I think that the meaning of this is so clear that no other construction is possible. The Act does not say five years before the creditor became such, but before his "right accrued ;" and it is obvious what that right must mean, from the previous words of the statute, which refer, in the case of purchasers and mortgagees, to the execution of the deed or instrument vesting in them their respective interests. When the Act referred to creditors it could not speak of a deed alone as giving them their rights, because such rights might attach under a bankruptcy or by a decree in this Court; but it must mean a right to the lands, and then the judgment must be registered within five years before such right accrued, in order to give it priority over such right. I agree with the argument that the construction of the word "right" is the right of the creditor to dispute the right of the judgment creditor; but the right intended is a right to the land.

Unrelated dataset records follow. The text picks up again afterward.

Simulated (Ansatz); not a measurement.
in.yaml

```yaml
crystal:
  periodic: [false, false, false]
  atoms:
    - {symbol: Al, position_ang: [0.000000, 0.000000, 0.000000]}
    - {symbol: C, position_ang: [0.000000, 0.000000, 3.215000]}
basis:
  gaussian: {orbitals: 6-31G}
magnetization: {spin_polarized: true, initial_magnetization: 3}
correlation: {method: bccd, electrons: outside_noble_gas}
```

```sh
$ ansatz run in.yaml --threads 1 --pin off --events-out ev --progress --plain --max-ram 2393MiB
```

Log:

Then when does a creditor acquire a right against leasehold property, which is the property sought to be affected in this case? Of course, during the life of the owner there is no question. After his death the creditor's right is simply this: he has no specific right against the leasehold or against any other chattel of the deceased debtor of which his executor may have taken possession. He has a right to sue the executor and to obtain a decree against him; and I should have considerable doubt, and I do not now deter-[76]-mine the point, whether, upon a common decree for an account, any right would attach upon the leaseholds or upon any specific chattel, unless the decree also directed a sale of such leaseholds or chattel. Before bill filed or before decree he had no more right to leaseholds than to any other chattel-in other words, he had no right at all. He had only a right to see that the executor got in all the property, and applied it in payment of the debts. Suppose the executor had sold the leaseholds in order to pay the debts, an unregistered judgment is not void, but the judgment creditor could come in in priority to simple contract creditors in the administration of the proceeds of the sale. It was argued that an executor is a trustee in this Court, and if he improperly aliens the assets this Court, at the suit of a creditor, will follow them into the hands of the assign, and will allow the creditor to fasten upon them. That would apply to any chattel, but it does not shew that a creditor has any lien upon specific parts of the assets. If he can shew that the executor has sold plate, for instance, to pay a debt of his own to a person who was aware of the fraud, the creditor may follow it.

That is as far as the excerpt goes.